The book attempts to follow the progress of societies post-cure by means of a journal, a time-honoured technique which can work quite well. Here, however, the author uses it to shoehorn in every little bit of speculation about the consequences that he can think of, sometimes in only a few lines, bullet-point style. To say that this makes the book disjointed would be an understatement. It would have been far better, I feel, to focus more tightly on the main character, John, and make it truly personal. Taking a chapter to describe the problems of a character in China, where the cure was banned, based tenuously on the idea that John once knew him, doesn't serve to connect the reader with those problems.

The pseudo-journal follows John's life as society gradually adapts (or rather, fails to adapt) to increasing numbers of people who don't grow old and die. The author tries to demonstrate the various approaches taken by individuals and governments, but it really covers too much ground to make an interesting story. Some aspects worked well, for instance, the changes in technology are never explained, they simply pop up in references to plug-ins and WEPS, used as if the reader is perfectly familiar with them. It became fun trying to work them out. Other aspects, like an outbreak of 'sheep flu' are described in detail, as in a news report, and this was more tedious.

For anyone who likes to watch the apocalypse unfolding, slowly, over several generations, this book might do the trick. It's been nominated for a number of awards so clearly its unusual storytelling technique is appreciated in critical quarters. For me, though, it failed at the most basic level, in not giving me any characters I could connect with, and breaking the story into dozens of disjointed chunks. Two stars.

Fiction Review: 'Stonemouth' by Iain Banks

This is one of those odd books that I found enjoyable to read at the time, but when I put it down, I lapsed into so-what? apathy. The premise is a fairly trite one. A mid-twenties man returns to his childhood home for a funeral, and spends the time reminiscing about growing up, being astonished at the changes that have taken place and equally astonished at the things that remain unchanged, and resolving a few loose ends from his departure five years before. So far, so ho-hum. The twist here is that the setting is a small town set in the northeast of Scotland, ruled in relative calm by two gangster families, and our hero was run out of town after almost marrying the daughter of one family.

The setting was one of the attractions for me. I live less than two hours' drive from the supposed location of the town of Stonemouth, and many of the descriptions of the beaches, forests and streets rang very true. Banks' descriptive prose is wonderfully lyrical, and captured the atmosphere beautifully. It was a little disconcerting that a major road bridge played a prominent role in the story; there are so few of those up here, that I kept visualising it as one of the known bridges - the Kessock bridge was my personal mental image - which pulled the book's geography out of alignment, as if the map was stretched out of true.

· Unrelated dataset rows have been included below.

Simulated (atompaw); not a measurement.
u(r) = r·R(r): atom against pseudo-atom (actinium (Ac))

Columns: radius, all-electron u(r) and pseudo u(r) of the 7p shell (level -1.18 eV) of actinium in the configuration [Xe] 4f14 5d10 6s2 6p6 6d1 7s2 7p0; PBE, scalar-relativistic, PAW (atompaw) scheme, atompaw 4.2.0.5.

The childhood reminiscences worked less well. Some were funny and some were tragic but none of them really tore at my heart as perhaps they should have done. Some of main character Stewart's friends were, frankly, too stupid for words. The book interleaves the present-day events with vignettes from the past in order to keep hidden a couple of mysteries: what Stewart did to get him run out of town, and what really happened to the brother of his almost-wife? These were enough to keep me turning the pages, so they worked as intended, but frankly the revelations weren't particularly mind-blowing.

Stewart himself is rather a nothing character. He seems fairly blank, rarely expressing any emotion other than fear, although his continuing affection for almost-wife Ellie is rather touching. Of the others, Ferg the sardonic bisexual is far and away the most interesting. I'd have been happy reading an entire book about him, actually. The rest were either caricatures (Ellie's thuggish brothers, the stupid friends) or nonentities (like Ellie herself, drifting aimlessly through life), although Ellie's younger sister Grier probably rates a mention as having slightly more personality.

The final chapters are melodramatic, which seems to be obligatory these days, and the story then tailspins off into an implausible resolution for the main characters. The plot also fails one of my favourite tests: could most of the plot be resolved if the principals simply sat down and talked everything through? In this case, it was a puzzle to me why Ellie, in particular, didn't say to her family: I'll decide my own future, thank you very much. As she does, in fact, later on. The plot hinges on her being the sort of person who allows herself to be pushed around, but only until the plot requires her to push back. So that was a big fail, as far as I'm concerned. Three stars.